The Securities and Exchange Commission (SEC) is moving forward with a plan that could boot Chinese companies from U.S. stock exchanges, Bloomberg reported.
The regulation, intended to be introduced before year’s end, would have the effect of delisting companies for not following U.S. auditing rules. The issue has been fast-tracked since August and centers around the refusal from China to let U.S. inspectors from the Public Company Accounting Oversight Board (PCAOB) look over audits from Alibaba, Baidu, and other firms trading in American markets, Bloomberg reported.
The rising tensions between the two countries have exacerbated the problem, according to Bloomberg, while the accounting scandal at China’s Luckin Coffee didn’t help, either. Leaders in China, according to PYMNTS, have reportedly begun compiling a blacklist of U.S. companies which would be targeted for punishment in the ongoing spat over data privacy with TikTok and WeChat still moving through the courts.
The move by the SEC could further stir the pot between the two superpowers as the President Donald Trump administration winds down heading into January. The move is also unusual in that SEC Chairman Jay Clayton will step down when Trump leaves in January, and no legislation is likely to be finished in that short a time, which leaves President-elect Joe Biden to choose a new SEC leader and continue with the issue, Bloomberg reported.
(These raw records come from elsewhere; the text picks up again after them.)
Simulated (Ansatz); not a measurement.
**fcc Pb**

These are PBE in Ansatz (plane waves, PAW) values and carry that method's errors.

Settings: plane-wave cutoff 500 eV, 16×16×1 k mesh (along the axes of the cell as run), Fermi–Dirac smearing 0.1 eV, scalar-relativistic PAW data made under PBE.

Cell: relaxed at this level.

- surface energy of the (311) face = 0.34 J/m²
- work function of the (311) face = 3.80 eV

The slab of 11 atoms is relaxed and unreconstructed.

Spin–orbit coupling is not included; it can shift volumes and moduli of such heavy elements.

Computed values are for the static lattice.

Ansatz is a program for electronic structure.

But by pushing a vote through now, Clayton will force both Republican and Democratic members of the commission to go on record as saying whether they support harsher restrictions on Chinese companies, which is a rare example of an issue with bipartisan support in Congress right now, Bloomberg reported.
The issues with audit inspections go back to the 2002 Sarbanes-Oxley Act, which was set up after the collapses of Enron and WorldCom and instituted the PCAOB to regularly inspect the companies that look over other companies’ books.